As the BS170 can only "deliver" 500mA of Id max peak, this circuit would not be able to control the engine/motor.
To do so, we could change the MOSFET and use another one with enough ID current to fulfill the engine/motor demands. With this change we would also need to do some arrangments so that the new circuit wopuld match the same response as with the BS170. We would need, for instance, to adjust the Vt by increasing/decreasing the C value or the Rg2 value.

I need some help here, please!

 

hi,
That looks OK to me.
You could consider using FET with a higher Vgs turn on voltage.

E

 

Morning... Eric, I need some help with my last circuit...

The goal was to invert the circuit response! To be honest, someone helped me designing that circuit. The fact is that I'm struggling to explain the changes.

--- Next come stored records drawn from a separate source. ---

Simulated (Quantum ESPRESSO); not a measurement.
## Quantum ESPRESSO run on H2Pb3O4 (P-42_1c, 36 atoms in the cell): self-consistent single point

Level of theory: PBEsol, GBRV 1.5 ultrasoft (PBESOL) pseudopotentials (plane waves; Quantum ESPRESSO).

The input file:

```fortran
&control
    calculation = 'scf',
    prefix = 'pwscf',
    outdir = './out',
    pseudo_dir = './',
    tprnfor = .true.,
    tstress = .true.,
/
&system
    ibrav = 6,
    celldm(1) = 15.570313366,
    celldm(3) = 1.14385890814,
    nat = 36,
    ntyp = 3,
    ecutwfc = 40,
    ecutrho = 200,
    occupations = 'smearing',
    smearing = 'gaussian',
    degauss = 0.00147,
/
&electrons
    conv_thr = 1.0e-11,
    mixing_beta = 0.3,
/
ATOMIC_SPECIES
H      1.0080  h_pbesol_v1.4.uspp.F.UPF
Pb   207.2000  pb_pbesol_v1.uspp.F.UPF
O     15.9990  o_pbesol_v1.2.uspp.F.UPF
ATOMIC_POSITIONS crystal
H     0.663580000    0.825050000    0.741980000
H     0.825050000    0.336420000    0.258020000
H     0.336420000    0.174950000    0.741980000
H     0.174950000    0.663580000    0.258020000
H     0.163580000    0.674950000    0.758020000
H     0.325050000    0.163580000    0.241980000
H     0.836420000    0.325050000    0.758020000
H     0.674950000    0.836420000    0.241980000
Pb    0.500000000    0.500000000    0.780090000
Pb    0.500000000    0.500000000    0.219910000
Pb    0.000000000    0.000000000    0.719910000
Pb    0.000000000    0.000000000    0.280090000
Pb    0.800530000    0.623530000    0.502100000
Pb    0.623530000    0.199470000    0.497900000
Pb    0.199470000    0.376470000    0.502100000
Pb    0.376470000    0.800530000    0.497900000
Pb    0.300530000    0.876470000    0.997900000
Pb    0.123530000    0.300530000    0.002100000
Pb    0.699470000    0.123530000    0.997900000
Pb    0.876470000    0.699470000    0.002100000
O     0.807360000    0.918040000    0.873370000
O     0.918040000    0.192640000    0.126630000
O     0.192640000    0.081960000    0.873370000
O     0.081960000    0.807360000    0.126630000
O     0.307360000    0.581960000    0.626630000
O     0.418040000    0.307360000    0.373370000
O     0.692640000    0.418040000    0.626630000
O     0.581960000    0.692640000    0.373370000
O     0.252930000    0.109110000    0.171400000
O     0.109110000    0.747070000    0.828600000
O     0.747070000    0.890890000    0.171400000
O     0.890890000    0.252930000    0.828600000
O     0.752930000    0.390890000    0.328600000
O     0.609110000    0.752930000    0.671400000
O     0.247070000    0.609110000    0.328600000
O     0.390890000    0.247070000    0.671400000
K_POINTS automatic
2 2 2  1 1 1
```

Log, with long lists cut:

The plot says me that at t=2s the pulse is OFF and the capacitor starts charging.
Then, when the Vg >= Vt the current starts flowing thru the MOSFET. At the end of the simulation, next to t=35s, the capacitor charge is close to it's max (10V from the Voltaqe source on the right).

Is this correct????

 

hi,
Before the switch is operated, the FET is conducting due the 1meg resistor to +10V, so both ends of the 10uF and the Gate are at +10v.

Operating the switch connects the Gate and the lower end of the 10uF to 0V , so the 10uF charges upto 10V and the FET is not conducting as the Vgs is below the turn on threshold voltage of the FET.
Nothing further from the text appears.